Mr SCULLIN (Yarra) .- This is the principal machinery clause of the bill. I suggest that there is such a close relation between clauses 5 and 6 that some reference to clause 6, and the amendments proposed to be made to it, might be permitted in discussing the present clause. I am opposed to this clause, because it provides what I consider to be an unnecessary method of securing money from a State. I do not desire to traverse all the ground that I covered during the debate on the second reading of the bill; but under this clause an extraordinary method of recovering money due by a State is provided. Some honorable members seem to have the idea that the last Government attempted to recover the money with respect to which the New South Wales Government had made default, and it having failed, it was necessary to bring down this extraordinary legislation. That is an entirely erroneous impression.

Mr Maxwell - ls the right honorable gentleman referring to the clause as proposed to be amended?

Mr SCULLIN - The amendments proposed in this clause make practically no difference to my argument, and the amendments proposed in clause 6 make no substantial difference to it; they do not remove my objections to both clauses.

Mr Gregory - How would the right honorable member make a State Government stand up to its obligations?

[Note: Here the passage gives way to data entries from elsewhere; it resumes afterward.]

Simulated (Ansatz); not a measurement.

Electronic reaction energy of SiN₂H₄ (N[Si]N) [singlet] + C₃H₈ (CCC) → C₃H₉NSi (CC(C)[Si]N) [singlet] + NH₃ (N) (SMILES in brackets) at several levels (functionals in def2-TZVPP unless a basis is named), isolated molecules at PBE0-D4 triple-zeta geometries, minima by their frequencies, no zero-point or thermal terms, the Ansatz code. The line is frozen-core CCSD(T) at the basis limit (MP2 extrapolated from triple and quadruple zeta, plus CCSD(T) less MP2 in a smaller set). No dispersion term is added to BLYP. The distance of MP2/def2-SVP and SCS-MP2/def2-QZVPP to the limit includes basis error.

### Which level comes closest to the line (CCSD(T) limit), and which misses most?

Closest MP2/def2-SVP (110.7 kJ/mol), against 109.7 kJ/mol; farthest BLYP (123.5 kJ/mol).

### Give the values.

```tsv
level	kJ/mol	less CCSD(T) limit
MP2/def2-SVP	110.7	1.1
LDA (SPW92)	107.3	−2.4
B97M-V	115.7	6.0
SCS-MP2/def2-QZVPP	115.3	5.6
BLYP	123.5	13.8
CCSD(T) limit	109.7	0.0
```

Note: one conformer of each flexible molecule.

Mr SCULLIN - The last Government issued writs against the New South Wales Government. There was some criticism as to the delay that occurred; but there was no unnecessary delay. My Government had a new situation to grapple with. After it had gone a certain distance with its legal proceedings, the Premiers Conference was held. At that conference, seven governments, including the Government of New South Wale3, were represented. The Premier of New South Wales attended the gathering, and discussed for weeks the .plan for financial rehabilitation, in which he joined. The various governments agreed unanimously to effect economies for the purpose of balancing their budgets, and then we launched the scheme for the conversion of bonds amounting to over £500,000,000 with respect to our internal debts. 1 submit that it would have been ridiculous for the Commonwealth Government to proceed with its litigation while the Premiers Conference was in progress, or during the period when attention was being directed to the internal conversion loan. My Government merely marked time while it was conferring with the various State Governments, because we hoped that the Premier of New South Wales would give effect to the plan. It is true that Mr. Lang, who, I believe, discussed, the plan earnestly, wanted the interest rates scaled down to 3 per cent. ; but he accepted the best terms he could get. That indicated to my Government that to that extent the Lang plan had been modified, and that the Premier of New South Wales was willing to fall into line with the rest of the governments of Australia in regard to the conversion loan. Therefore, my Government did not push on with the legal proceedings against New South Wales.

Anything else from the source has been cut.